The top federal prosecutor for New Orleans has removed himself from the case of four conservative activists arrested last week while trying to capture hidden camera footage in a senator's office, the Department of Justice said Monday.
A Justice Department news release said Jim Letten, U.S. Attorney for the Eastern District of Louisiana, recused himself from the case a day after the Jan. 25 arrests in Democrat Sen. Mary Landrieu's office in New Orleans. Letten's top lieutenant, assistant U.S. Attorney Jan Mann, has taken over.
The news release didn't say why Letten removed himself, and his spokeswoman Anna Christman said she couldn't comment.
One of the suspects is the son of Letten's Shreveport-based counterpart.

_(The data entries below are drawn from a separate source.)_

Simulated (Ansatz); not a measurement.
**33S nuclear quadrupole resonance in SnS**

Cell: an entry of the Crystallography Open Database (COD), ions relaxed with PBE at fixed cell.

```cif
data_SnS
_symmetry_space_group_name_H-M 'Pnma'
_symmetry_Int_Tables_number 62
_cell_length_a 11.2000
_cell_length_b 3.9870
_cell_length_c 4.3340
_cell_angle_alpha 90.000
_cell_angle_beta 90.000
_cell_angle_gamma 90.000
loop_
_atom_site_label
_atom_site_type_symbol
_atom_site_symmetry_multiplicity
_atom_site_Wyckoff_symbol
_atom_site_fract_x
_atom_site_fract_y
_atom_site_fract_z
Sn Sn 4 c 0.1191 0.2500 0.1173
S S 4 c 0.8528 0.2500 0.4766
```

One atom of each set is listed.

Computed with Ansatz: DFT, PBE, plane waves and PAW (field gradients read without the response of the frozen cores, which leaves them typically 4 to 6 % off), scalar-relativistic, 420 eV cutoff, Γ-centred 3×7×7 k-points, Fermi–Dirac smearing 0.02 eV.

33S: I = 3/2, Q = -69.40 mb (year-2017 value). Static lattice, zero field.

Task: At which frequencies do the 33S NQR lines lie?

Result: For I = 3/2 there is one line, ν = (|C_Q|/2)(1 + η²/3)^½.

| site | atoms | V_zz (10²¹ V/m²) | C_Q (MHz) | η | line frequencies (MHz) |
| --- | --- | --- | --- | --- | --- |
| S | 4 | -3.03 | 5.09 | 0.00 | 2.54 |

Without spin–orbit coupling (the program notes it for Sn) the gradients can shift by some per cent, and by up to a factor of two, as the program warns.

Another man who was arrested, daredevil videographer James O'Keefe, has said the group wanted to investigate complaints that constituents calling Landrieu's office couldn't get through to criticize her support of a health care reform bill. Landrieu's office has said O'Keefe's explanation is feeble, and the case should be thoroughly investigated.
Authorities said O'Keefe used his cell phone to try to capture video of two other men who posed as telephone repairmen and asked to see the phones at Landrieu's office. The fourth is accused of waiting outside in a car with a listening device that could pick up transmissions.
O'Keefe is known nationally for hidden-camera videos targeting the community-organizing group ACORN.
In an interview Monday on Sean Hannity's talk show on Fox News, O'Keefe likened the group's actions to techniques investigative journalists use.
"I really did not think we broke any laws," he said. "I think this is sort of a misunderstanding."
O'Keefe wouldn't explain in detail what the four were doing in the office, but he acknowledged using a hidden camera and a cell phone to record video of their interactions with Landrieu's staff. He said he wants the recordings to be released.
Also arrested were Robert Flanagan of New Orleans, Joseph Basel of Minnesota and Stan Dai of the Washington, D.C., area, all 24. All four face a charge of entering federal property under false pretenses for the purpose of committing a felony, which carries up to 10 years in prison. They are free on $10,000 bail and are due back in court Feb. 12.
Flanagan is the son of the Shreveport-based acting U.S. attorney for Louisiana's Western District, William Flanagan.
Robert Flanagan's lawyer, J. Garrison Jordan, said he doesn't know why Letten left the case.
"I have no idea," he said. "It would just be speculation on my part."